From the field to the fork, we need diversity in agriculture. I’m proud to say that here at USDA, we are doing our part to make sure young people have access to the wide array of opportunities available. Over the next five years, we can expect to see an average of 57,900 jobs become available annually in food, agriculture, renewable natural resources and the environment. However, only 35,400 students will graduate with the specialized degrees and expertise to fill those jobs, leaving 39 percent to be filled by young people with talent in other areas. We need to expand the talent pool and change the dialogue to show agriculture as an attractive, meaningful career path.
Recently, I had the pleasure of participating in a roundtable discussion with leaders from industry, higher education, and the nonprofit sector to share best practices on how we can come together to grow a diverse pipeline of talent for U.S. agriculture. Together, we were able to discuss what’s working, and where we can improve to create opportunities for young people of all backgrounds to ultimately strengthen the ag workforce.

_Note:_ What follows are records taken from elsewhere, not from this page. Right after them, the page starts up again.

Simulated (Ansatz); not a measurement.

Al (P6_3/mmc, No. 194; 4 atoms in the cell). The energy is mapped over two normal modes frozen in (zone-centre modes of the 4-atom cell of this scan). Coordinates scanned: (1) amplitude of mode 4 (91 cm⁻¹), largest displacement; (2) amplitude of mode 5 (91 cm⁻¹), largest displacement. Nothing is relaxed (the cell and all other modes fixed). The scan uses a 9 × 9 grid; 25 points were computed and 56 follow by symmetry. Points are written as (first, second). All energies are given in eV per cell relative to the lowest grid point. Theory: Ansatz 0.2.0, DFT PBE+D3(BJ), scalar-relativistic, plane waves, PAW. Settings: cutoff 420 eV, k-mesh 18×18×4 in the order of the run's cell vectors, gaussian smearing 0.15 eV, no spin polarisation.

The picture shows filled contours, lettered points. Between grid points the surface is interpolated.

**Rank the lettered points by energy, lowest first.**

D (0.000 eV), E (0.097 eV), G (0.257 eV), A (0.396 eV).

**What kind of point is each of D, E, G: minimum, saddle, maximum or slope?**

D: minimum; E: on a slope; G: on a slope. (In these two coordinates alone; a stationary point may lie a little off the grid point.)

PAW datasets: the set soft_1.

Diversity comes in many forms. For one, there’s diversity of experience. Whether you come from a farming background or not, there are opportunities to get involved in agriculture. Diverse perspectives help expand the reach and efficiency of products and technology developed by industry, and provide critical insight allowing us to improve the quality of services we provide here in the federal government. For businesses, hiring and promoting employees from diverse backgrounds will result in increased profitability, and by broadening the scope of the agricultural workforce, we’re helping to create economic opportunities and foster prosperous careers that can last a lifetime.
Gender diversity is important too. Through our Women in Ag network here at USDA, we’re changing the face of agriculture by empowering women with the tools they need to succeed. Many of our agribusiness partners are taking similar approaches to change the make-up of their executive teams and boards, as well as their employee bases. It’s not always easy being a female leader in a male-dominated industry, but through mentorship and conversations on shared experiences we can take steps to make sure women are recognized as equal partners on farms, in businesses, and in the board room.
I’m optimistic about what’s to come, and I know that by working together and holding each other accountable, we will create a more inclusive agricultural workforce for the future.